December 19, 2004

Queenie Discovers Electricity

A certain blogger, whom we'll call X, gave me a treasure earlier this evening, the tale of X's earliest memory: sticking a bobby-pin in a lamp socket. I squealed with delight at the sheer metaphor of it (you would too, if I welshed on this bloggers inblognito, which I won't) and speculated snarkily on the brain damage potential in such an incident. I was smirking...for a second. Then, I remembered...

I was eight, and we were living in Eufaula, Alabama. Long, hot-as-shit summer day. Neighbor kids were at camp. Cross-the-street girl was grounded. Swim Team did not meet. Cable did not yet exist, nor did X-Box nor Playstation nor even Atari. There was no internet, no computer. Daddy was on a business trip and momma had a migraine, so I was left to my own infernal devices.

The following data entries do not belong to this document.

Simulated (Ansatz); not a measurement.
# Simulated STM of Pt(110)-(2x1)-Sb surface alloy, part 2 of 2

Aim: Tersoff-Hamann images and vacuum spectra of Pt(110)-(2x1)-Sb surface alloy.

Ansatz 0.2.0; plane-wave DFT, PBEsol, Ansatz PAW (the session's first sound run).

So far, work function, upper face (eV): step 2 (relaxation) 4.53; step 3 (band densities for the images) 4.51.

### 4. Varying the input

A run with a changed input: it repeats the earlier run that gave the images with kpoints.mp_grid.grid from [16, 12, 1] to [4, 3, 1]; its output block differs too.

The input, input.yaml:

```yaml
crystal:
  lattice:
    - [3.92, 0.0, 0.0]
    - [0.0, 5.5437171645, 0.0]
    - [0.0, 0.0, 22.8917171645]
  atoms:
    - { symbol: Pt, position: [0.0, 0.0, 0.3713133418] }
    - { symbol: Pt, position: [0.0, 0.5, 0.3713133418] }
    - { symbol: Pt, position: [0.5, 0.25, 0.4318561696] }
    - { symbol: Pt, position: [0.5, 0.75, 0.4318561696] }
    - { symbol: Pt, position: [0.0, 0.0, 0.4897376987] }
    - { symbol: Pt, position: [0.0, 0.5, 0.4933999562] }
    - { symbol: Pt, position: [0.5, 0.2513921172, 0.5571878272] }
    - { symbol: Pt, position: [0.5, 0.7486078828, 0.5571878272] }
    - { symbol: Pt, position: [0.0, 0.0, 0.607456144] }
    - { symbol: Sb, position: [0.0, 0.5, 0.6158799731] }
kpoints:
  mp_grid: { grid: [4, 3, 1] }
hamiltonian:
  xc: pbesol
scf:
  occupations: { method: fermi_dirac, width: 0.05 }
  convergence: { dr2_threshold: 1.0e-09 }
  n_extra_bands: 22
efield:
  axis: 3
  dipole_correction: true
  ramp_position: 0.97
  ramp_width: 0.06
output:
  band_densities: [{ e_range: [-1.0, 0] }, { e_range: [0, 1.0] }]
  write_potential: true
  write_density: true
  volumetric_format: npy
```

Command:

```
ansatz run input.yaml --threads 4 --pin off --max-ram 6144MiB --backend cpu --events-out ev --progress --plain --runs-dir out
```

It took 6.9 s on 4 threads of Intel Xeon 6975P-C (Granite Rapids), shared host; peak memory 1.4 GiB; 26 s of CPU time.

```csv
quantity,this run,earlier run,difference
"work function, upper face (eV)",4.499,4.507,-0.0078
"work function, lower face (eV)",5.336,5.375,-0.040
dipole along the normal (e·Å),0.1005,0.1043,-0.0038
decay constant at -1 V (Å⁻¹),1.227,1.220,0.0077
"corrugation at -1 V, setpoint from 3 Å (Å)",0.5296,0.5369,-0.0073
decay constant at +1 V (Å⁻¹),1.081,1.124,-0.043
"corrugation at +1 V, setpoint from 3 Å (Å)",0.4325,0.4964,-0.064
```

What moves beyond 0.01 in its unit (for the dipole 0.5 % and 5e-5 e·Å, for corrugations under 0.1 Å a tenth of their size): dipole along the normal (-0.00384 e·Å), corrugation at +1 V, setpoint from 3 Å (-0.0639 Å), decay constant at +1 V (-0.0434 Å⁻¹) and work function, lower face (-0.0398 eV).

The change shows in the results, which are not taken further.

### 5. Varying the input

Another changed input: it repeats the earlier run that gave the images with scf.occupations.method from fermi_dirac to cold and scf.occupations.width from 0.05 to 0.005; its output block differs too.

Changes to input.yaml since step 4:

I remember that I'd been on something of a Star Trek kick - I was even trying my sci-fi lit wings by test-driving some of the Heinlein "Young Reader" stuff from the public library, just for fun - and I was really into the idea of space exploration, new worlds, alien races. My head was full of it, imagining myself as Space Ranger Queenie, Mistress of the Stars, jetting around in a bad-ass spaceship, conquering worlds and bringing "enlightenment" to the galaxy in a slutty-looking paramilitary-type uniform that usually involved spandex pants (give me a break, it was the seventies) and "Bionic Woman" type biotech implants.

Yeah.

I decided I'd play "pretend" and make-believe a spaceship out in the garage; since daddy's car was gone, there was plenty of room for me to set up a good one. I dragged some boxes into a rectangle shape, up against the wall, to be my ship. I brought pillows and blankets out there, to put padding between my skinny little behind and the hard concrete floor. I whipped out the Majik Markers and drew an array of buttons and squiggly things on the tops of the boxes - control panel, you know - and I wrangled the perennially ill-tempered family dog into the cockpit with me, to be my alien second-in-command. I plugged in the radio, purloined from the kitchen, as my com station, and I was all set up. I was ready to blast off!

I pulled momma's car key - also liberated from the kitchen - out of my shorts pocket, stuck it in the "ignition"...which, as I'm sure you have guessed, was the electrical outlet...and "blasted off".

I blasted, all right. The recoil from that thing knocked me clean across the garage, leaving behind a broad ding in the driver's side of momma's Town and Country Wagon (from the back of my head) and the slight smell of burning hair. I didn't leave the garage, but I sure enough saw plenty stars.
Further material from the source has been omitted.